I'm struggling with the logic behind kafkastream on the aggregations. I have records with string keys in the form of A_B_C and values that are basically a int value and i want to progressively aggregate on the key by getting the max of the values in a group and then from these max values the distinct values. I'll leave an example below that i hope helps in understanding what i need. What don't really understand is the logic of the aggregator. I understood the concept of the underlying state store (in case of a KGroupedTable) that allows to update the final output, but i don't understand how it behaves in a case where the key is changed (basically truncated) before grouping. I hope that the example below helps in clarifying what i mean. What i'd like to know is the feasibility of the thing and if anyone already run in something like that and what were the soluzione
In a topic i have records like, the keys are unique since the topic is compacted and it is firstly loaded as a table.
key | value |
---|---|
A_B_C | 1 |
A_B_D | 1 |
A_B_E | 3 |
A_G_F | 2 |
A_L_M | 1 |
I want the first aggregation to get the max value for each subkey
key | value |
---|---|
A_B | 3 |
A_G | 2 |
A_L | 1 |
and then get the distinct values grouped by the final subkey
key | value |
---|---|
A | (1,2,3) |
Moreover i receive tombstone events so by taking the example if i receive
key | value |
---|---|
A_B_E | null |
the aggregations, considering all the other records as above, should become
key | value |
---|---|
A_B | 2 |
A_G | 2 |
A_L | 1 |
and finally
key | value |
---|---|
A | (1,2) |
EDITS: table format
What you try to do is certainly possible, however, you need to consider a few things.
The max
aggregation you want to compute, is not "subtractable", ie, given the current max, you cannot just compute the new max if a new value is removed, but you need all values that go into the max
function.
An aggregation in Kafka Streams, only stores the current result, and updates the result on "add new value" and "remove old value". For eg, sum
this works well. If you current sum is 10, and you add 2, it become 12, and if you remove 2, you can compute 8 as new sum. However, for max
if the current max is 10, and 10 is removed, you cannot compute the new max (you would be able to compute a new max if 8 is added, as 10 stays the max, or if 12 is added, as 12 would become the new max).
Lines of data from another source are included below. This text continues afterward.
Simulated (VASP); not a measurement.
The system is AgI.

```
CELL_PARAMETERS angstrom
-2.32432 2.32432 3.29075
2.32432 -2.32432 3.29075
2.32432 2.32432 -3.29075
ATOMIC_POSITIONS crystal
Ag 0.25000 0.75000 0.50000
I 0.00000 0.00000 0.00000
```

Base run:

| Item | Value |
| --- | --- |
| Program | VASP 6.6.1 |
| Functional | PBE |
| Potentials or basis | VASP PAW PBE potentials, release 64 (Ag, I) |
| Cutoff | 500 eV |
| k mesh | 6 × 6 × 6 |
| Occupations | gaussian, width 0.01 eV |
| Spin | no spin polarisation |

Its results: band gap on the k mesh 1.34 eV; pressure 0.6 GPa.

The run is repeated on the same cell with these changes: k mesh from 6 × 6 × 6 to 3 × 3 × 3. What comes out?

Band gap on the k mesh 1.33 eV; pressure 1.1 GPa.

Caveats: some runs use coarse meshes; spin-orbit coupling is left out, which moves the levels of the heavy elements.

Thus, you will need to do a "two step" aggregation: the first step, will "collect" all values (eg, in a list -- Kafka Streams already provides ListSerdes
you can use), and the second step takes the list to compute the max
. This way, when a value is removed, you can strip it from the list, and the second step can compute the new max with the updated list as input:
KTable<String, Integer> input = builder.table(...);
KTable<String, List<Integer>> valueList =
input.groupBy(/* set first sub-key */)
.aggregate(/* maintain a list of values */);
// for the remove step, just scan the list,
// and remove the first value which matches the removed value
KTable<String, Integer> max =
valueList.mapValue(/* scan the list, find the max, and return it*/);
For the distinct step, you will need to do the same. First collect a list of all values (including duplicates), and use mapValues()
to remove duplicates for the final result.
Note: keeping duplicates in the List
is important in both steps, to compute the correct result.